Parallel File Copy
I have a list of files I need to copy on a Linux system - each file ranges from 10 to 100GB in size.
I only want to copy to the local filesystem. Is there a way to do this in parallel - with multiple processes each responsible for copying a file - in a simple manner?
I can easily write a multithreaded program to do this, but I'm interested in finding out if there's a low level Linux method for doing this.
Solution 1:
If you system is not thrashed by it (e.g. maybe the files are in cache) then GNU Parallel http://www.gnu.org/software/parallel/ may work for you:
find . -type f -print0 | parallel -0 -j10 cp {} destdir
This will run 10 concurrent cp
s.
Pro: It is simple to read.
Con: GNU Parallel is not standard on most systems - so you probably have to install it.
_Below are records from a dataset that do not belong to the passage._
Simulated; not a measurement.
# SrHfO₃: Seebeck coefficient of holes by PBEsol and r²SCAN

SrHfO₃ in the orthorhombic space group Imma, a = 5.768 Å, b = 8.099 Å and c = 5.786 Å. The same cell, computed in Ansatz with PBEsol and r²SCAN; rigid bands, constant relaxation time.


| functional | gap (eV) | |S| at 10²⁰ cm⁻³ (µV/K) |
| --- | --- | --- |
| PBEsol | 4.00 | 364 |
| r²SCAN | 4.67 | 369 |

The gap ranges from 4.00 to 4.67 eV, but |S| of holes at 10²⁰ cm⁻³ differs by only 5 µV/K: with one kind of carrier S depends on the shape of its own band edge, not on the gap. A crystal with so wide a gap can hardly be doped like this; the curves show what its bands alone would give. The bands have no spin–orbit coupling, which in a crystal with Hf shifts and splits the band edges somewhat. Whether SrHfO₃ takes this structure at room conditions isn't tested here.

If you want to keep the directory structure:
find . -type f -print0 |
parallel -0 -j10 mkdir -p destdir/{//}';' cp {} destdir/{//}
Watch the intro video for more info: http://www.youtube.com/watch?v=OpaiGYxkSuQ
See also https://oletange.wordpress.com/2015/07/04/parallel-disk-io-is-it-faster/ for a discussion of parallel disk I/O.
Solution 2:
There is no low-level mechanism for this for a very simple reason: doing this will destroy your system performance. With platter drives each write will contend for placement of the head, leading to massive I/O wait. With SSDs, this will end up saturating one or more of your system buses, causing other problems.